The Great Salt Lake is shrinking and we only have ourselves to blame. That’s the message of a new white paper released by Utah State University last week.

The water level of the Great Salt Lake is constantly fluctuating, both seasonally and from year to year as we cycle through periods of wet and dry, but that’s all just background noise to a distinct drying up trend over the past 150 years.

Craig Miller, an engineer with the Utah Division of Water Resources, created a virtual model of the Great Salt Lake for the paper -- a hypothetical version of what the lake would look like today if we hadn’t been drawing it down since the days of the state’s pioneers.

He calls this hypothetical level, the “natural” Great Salt Lake level. To figure out how much water would be in the lake, they started with historic lake levels from 1847. “We continued to add flows into the virtual lake equal to the amount of human depletions estimated for that year,” says Miller.

Craig Miller's natural Great Salt Lake Levels: Observed level of Great Salt Lake (dashed red line). The solid blue line shows a model of lake elevation in the absence of consumptive water uses. Averaged over the last 10 years, water use has lowered the lake 11 feet and decreased its volume by 48 percent.

After adding that water back to the lake year by year, the virtual untouched Great Salt Lake is 11 feet higher than the lake that’s actually sitting out there at one of its lowest levels in modern history. I asked Craig Miller to translate that into volume for me:

Today’s volume is about 9 million acre feet. At 4204.5 feet, which is the elevation of the surface of the lake with that extra 11 feet, the lake’s volume would be over 19 million acres. That’s an increase of 48%. “The volume would be close to double,” he says.

So, what do we learn from thinking about what the lake would look like without human interference? “Haven’t you always wondered what the lake would be like without humans here,” Miller asks me. I tell him that I have. “Me too,” he says, “This was a really fun project because it answered a lot of questions I’ve always had.”

But more than a fun math problem, this paper has some very real warnings.

Climate reconstructions have shown that there hasn’t been any dramatic decrease in natural water supply to Great Salt Lake over the past century and a half, so the lake is half the size it’s supposed to be solely because we’ve used that water on our lawns and fields and evaporation ponds instead.

A dried up Salt Lake would spell dangerous dust storms for the Wasatch Front and dry up over a billion dollars in annual income to the state. It would also be disastrous for millions of migratory birds.

But, if you’re not a birder or a brine shrimper, why should you care that the lake is half dried up?

“I think a lot of Utahns benefit from the lake without even knowing it,” says Josh Palmer, spokesperson for the Utah Division of Water Resources.
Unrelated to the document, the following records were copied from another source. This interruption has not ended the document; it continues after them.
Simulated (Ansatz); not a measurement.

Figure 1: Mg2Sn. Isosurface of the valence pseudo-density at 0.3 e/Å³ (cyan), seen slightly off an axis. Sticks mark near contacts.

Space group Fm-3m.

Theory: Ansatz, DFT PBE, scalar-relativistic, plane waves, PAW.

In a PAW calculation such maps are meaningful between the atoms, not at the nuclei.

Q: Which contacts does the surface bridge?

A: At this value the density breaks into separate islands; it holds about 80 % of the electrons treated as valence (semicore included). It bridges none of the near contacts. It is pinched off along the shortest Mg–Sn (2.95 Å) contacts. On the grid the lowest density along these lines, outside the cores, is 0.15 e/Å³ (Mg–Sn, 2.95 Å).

“Someone may not think a lot about the Great Salt Lake, but they love skiing and snowboarding in Utah. Well, the lake effect has a positive effect on our snowpack, so if you love powder, you should care about the Great Salt Lake. Some may not think about the Great Salt Lake itself but they love the variety of birds and other wildlife we see around the lake, so if you care about wildlife you should care about the Great Salt Lake. Some people don’t think about the Great Salt Lake, but they care about Utah’s economy. Well, the lake contributes a lot via recreation, brine shrimp, mineral extraction to Utah’s economy, so if you care about the economy, you should care about the lake.”

On the day that this white paper on the Great Salt Lake was released, Senate Bill 80 was heard by the Utah House Revenue and Taxation Committee. This is a bill that would take tax dollars currently reserved for transportation projects and set it aside instead for water infrastructure projects: Three projects specifically, one of which would divert more water out of the Bear River so that even less of it reaches the Great Salt Lake.

Credit Jennifer Pemberton
The Bear River meets the Great Salt Lake at the Bear River Migratory Bird Refuge. The Bear is the largest source of fresh water to the lake.

“It would be used as part of a solution to help meet the needs of a growing population,” says Palmer. “The water from Utah’s allocation was once projected to be needed in 2015, but due to conservation, agricultural conversions and other efficiency projects, it’s now not projected to be needed until 2040 or beyond.”

This Bear River Development Project is estimated to decrease the lake level by another eight and a half inches.

Senate Bill 80 passed out of the House Taxation committee and several committees before that. It’s on its way to a floor vote and if it passes, there will be a fund with a couple hundred million dollars in it, earmarked for developing the Bear River, which according to the Division of Water Resources, isn't going to happen anytime soon.

If we can hypothesize a lake without humans, we can hypothesize a Utah without politics, so SB80 aside and the Bear River Development Project aside, what can be done to help turn the downward trend of the lake around?

“We hope this starts a conversation,” says Palmer. “We hope that skier or that person who cares about the economy or the wildlife on the lake, will not only look into what’s happening with the lake, but look into how they can be part of the solution instead of part of the problem.”

But you have to care about the lake in the first place, or else the warnings in this paper are completely lost. So, Palmer says the Division of Water Resources wants to tie these facts to things people already care about.

“I grew up in Syracuse and I could ride my bike to the Great Salt Lake. I innately, because it’s part of where I grew up, care about the lake. There are people only know about the smell or the brine flies. They don’t understand that a lot of the things they already care about are better because of the lake.”